Grauw’s blog
Mercurial shallow clones and repository sizes
A colleague of mine was asking whether Mercurial supported shallow clones. The short answer is no. The slightly longer answer is, it’s under development.
But if you ask me, shallow clones aren’t really needed. Aside from being sort of against the point of having a DVCS, you don’t actually gain that much. I did some measurements (on Windows):
- Mozilla-central repository:
- Files: 41926
- Repository size: 241 MB
- Working copy size: 287 MB (87,4 MB zipped)
- Clone time: 276 seconds (0,8 MB/sec)
- Python trunk repository (going back to 1990!):
- Files: 4199
- Repository size: 97,1 MB
- Working copy size: 55,7 MB (14,8 MB zipped)
- Clone time: 82 seconds (1,2 MB/sec)
- Mercurial repository:
- Files: 1144
- Repository size: 15,4 MB
- Working copy size: 6,86 MB (2,08 MB zipped)

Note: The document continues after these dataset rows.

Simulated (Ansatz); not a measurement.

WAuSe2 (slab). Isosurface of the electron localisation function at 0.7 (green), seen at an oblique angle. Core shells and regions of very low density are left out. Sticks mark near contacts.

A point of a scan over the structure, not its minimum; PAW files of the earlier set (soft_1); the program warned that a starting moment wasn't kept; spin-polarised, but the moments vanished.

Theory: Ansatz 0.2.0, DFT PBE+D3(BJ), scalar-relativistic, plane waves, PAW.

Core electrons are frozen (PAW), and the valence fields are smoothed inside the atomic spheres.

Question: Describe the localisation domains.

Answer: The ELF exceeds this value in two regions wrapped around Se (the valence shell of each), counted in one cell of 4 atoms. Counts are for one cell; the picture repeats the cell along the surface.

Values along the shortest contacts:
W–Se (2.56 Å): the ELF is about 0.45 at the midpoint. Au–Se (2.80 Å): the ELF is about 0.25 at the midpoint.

- Clone time: 25 seconds (0,6 MB/sec)
- Backbase 4 repository (converted from SVN):
- Files: 4691
- Repository size: 77,9 MB
- Working copy size: 74,6 MB (33,6 MB zipped)
- Backbase cobrowse repository (converted from SVN):
- Files: 1703
- Repository size: 79,6 MB
- Working copy size: 39,3 MB (24,0 MB zipped) (was 87,2 MB 400 revisions ago!)
The repository size is roughly what will be transferred over the wire when cloning. The zipped size gives an indication of the theoretical optimal case where you would retrieve just the files and no history. Note that this does not include metainformation which would also get transmitted with shallow clones — e.g. Python’s changelog is ~10 MB. Finally clone time is the time it takes to do hg clone -U, which skips updating the working directory so is a reasonable approximation of the time spent downloading and creating the repository.
Also of note are some further measurements I did with the Mozilla repository. When I copy it on my hard drive between different disks, it actually also takes a lot of time: 174 seconds! (The Python repository took 23 seconds.) Creating a working copy from the repository also takes a long time, 241 seconds. My guess is that this is likely because of the large amount of small files.
So in other words, even if you would cut the download time of the Mozilla repository by making the shallowest of clones, much cloning time is still spent creating the large amount of small files. A little math suggests that for this repository, you would only be able to bring down the clone time by some 20%.
Conclusion
Looking at these numbers, first of all, in most cases just thinking about how ‘shallow’ you want to clone a repository is probably already going to take more time than to just clone it ;p. And what would you gain? A slightly shorter clone time perhaps, but you lose the ability to look at the full history. And how often do you do a complete clone? Only the first time.
For local clones, Mercurial and git actually create hard links, so making a local clone is much faster (74 seconds Mozilla, 11 seconds Python) and hardly takes any disk space. Clones over a local network will of course be faster as well. And as for slow connections, because in the end the repository is completely hosted locally and few things require interaction with a central server, a DVCS is already very friendly towards those.
Finally, consider also that internet connections get faster every year, so even though repository size grows steadily over time, this does not necessarily have to become a problem. And hey, if it does, by that time Mercurial will have shallow cloning too :).

Bundles to the rescue by C2H5OH at 2010-04-09 11:26
Using downloadable bundles (daylies or weeklys) can speed up clone time. For example, downloading a bundle locally and cloning from it, then pulling from the remote repository if there were some new changesets not included in the bundle.